The Rainy Day
Henry Wadsworth Longfellow
Be still, sad heart! and cease repining;
Behind the clouds is the sun still shining;
Thy fate is the common fate of all,
Into each life some rain must fall,
Some days must be dark and dreary.
A few weeks ago, I sent out an SOS via FB. I asked for prayers because I was struggling at work. When I say struggling, I mean struggling. It was a very stressful time and lots going on that I could not control. Feeling out of control is never my favorite emotion and, as always, when things began to go south, I despaired. Where was God and why was he not acting on my behalf? He made all these promises in His word about fighting our battles for us. Why did it feel like he had abandoned me? As always, when going through a trying time, I tried to make sense of it. The truth is, though, no matter how much I try to decipher times of suffering, I cannot see the big picture, not like God can. Hence, I am left in the dark searching for a hand to grasp.
As it so happens, though I do not understand all the how’s and why’s of suffering, I do think that through His Word, God showed me something about suffering from a guy with a strange name: King Hezekiah. King Hezekiah was a King of Judah that I came across as I was reading through the Bible. I am reading through the Bible through a one-year plan. It has been fascinating to read the Old Testament and begin to piece together the history of God’s people, and how God is at work in the grand scheme of things.
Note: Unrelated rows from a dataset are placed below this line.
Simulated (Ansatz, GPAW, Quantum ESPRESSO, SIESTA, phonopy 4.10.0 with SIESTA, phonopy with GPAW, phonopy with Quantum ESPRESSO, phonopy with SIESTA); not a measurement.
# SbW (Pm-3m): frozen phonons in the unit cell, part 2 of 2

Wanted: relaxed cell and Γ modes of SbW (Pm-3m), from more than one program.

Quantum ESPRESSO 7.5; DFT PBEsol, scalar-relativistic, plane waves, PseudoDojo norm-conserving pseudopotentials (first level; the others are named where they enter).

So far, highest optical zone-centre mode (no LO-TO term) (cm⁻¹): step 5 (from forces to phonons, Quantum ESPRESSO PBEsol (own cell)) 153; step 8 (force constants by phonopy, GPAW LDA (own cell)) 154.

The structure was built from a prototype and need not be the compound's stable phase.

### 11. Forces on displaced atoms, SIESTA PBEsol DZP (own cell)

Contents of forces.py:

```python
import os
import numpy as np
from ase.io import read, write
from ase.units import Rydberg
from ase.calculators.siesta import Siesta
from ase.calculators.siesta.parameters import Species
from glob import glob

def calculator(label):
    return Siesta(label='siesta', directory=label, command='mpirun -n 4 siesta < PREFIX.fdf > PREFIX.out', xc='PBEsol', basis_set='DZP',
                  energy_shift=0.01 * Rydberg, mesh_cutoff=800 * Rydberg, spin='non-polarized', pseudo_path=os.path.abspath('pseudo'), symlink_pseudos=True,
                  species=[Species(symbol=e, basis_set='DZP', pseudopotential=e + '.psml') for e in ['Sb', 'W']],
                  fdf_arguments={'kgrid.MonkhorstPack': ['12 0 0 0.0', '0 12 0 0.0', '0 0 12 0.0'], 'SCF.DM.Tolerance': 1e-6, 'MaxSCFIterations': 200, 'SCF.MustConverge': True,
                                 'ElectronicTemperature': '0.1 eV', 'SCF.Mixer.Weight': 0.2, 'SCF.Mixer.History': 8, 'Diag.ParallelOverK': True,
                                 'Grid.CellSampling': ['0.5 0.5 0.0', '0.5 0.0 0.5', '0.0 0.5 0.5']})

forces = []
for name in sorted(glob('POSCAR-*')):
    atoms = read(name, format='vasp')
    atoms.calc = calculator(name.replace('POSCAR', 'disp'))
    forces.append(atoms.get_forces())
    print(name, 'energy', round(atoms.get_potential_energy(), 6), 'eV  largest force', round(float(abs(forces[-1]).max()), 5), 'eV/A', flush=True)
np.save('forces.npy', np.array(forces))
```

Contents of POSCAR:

Currently, I am in 2nd Kings and 2nd Chronicles along with some of the prophets like Isaiah. Most of the Kings do not get much of a mention. Generally, they are a blip and described in one of two ways, either they followed in the way of King David, a king described as a man after God’s own heart, or they do not. Several kings in, I came across King Hezekiah. His father, Ahaz was completely faithless to the Lord and pursued evil. Then, when evil pursued him, rather than turning to the only One who could rescue him, he became even more faithless to God. But Hezekiah, his son, he was the opposite. He cleansed the Temple, his people’s place of worship, restored temple worship, and even got the Israelites back together for the celebration of Passover. Every work that he undertook in the service of God he did with all his heart and the Bible says he prospered. In addition, when the King of Assyria came to attack along with a vast army, he told the people this in 2 Chronicles 32:8:
7 “Be strong and courageous. Do not be afraid or discouraged because of the king of Assyria and the vast army with him, for there is a greater power with us than with him. 8 With him is only the arm of flesh, but with us is the Lord our God to help us and to fight our battles.”
Pretty impressive resume so far.
But then things change. In fact, times begin to get better. When the Lord delivers Jerusalem from the King of Assyria, many people bring precious things to Hezekiah in celebration of his great victory. In fact, the Bible says, [Hezekiah] was exalted in the sight of all nations from then on. Fast forward to the latter years of his life and Hezekiah becomes sick. He is on the verge of death. During his affliction, he prays to the Lord. God answers him almost immediately, granting him 15 more years of life. He even does a miraculous sign to prove that he is going to heal Hezekiah.
Amazing story, right? Sounds like a guy who has it all together.
Unfortunately, that is not the end of the story. The very next verse after Hezekiah receives his sign, the Bible goes on to say this:
25 But Hezekiah’s heart was proud, and he did not respond to the kindness shown him; therefore, the Lord’s wrath was on him and on Judah and Jerusalem.
Hezekiah had many riches and much honor at the end of his life, but you know what he did not have? He did not have what he needed most, a heart that followed God. He was proud and rich and probably very happy. But what do all those things matter if you do not have the One who gives you all the goods in the first place?
So, as I look at my own time in the valley these last several weeks, I wonder what lessons I can learn from Hezekiah. As I reflected on his story, I recognized something of myself in him. Namely, that I tend to seek God when things are bad, but when they are good I kind of forget about Him. Hezekiah prayed fervently to God when things were at their worst and it occurred to me that I do the same. The challenge is remembering God when things are good. The Israelites are a prime example. Once they were settled in the Land that God had promised them, the Land he gave to them, they forgot about Him. They felt like they were responsible for all the good in their lives. They started to worship other gods and they forgot about the One who had given them all their blessings in the first place.
It is easier for me to seek God when I am at the end of my rope. When life is good and things are cruising in the direction, I want them to be, well, it is then that I might be in more trouble. So, my prayer for myself lately has been that no matter how good life gets, I would not grow apart from God. I would not become prideful and leave behind the One who has never left me behind. May God grant it for Jesus’ sake.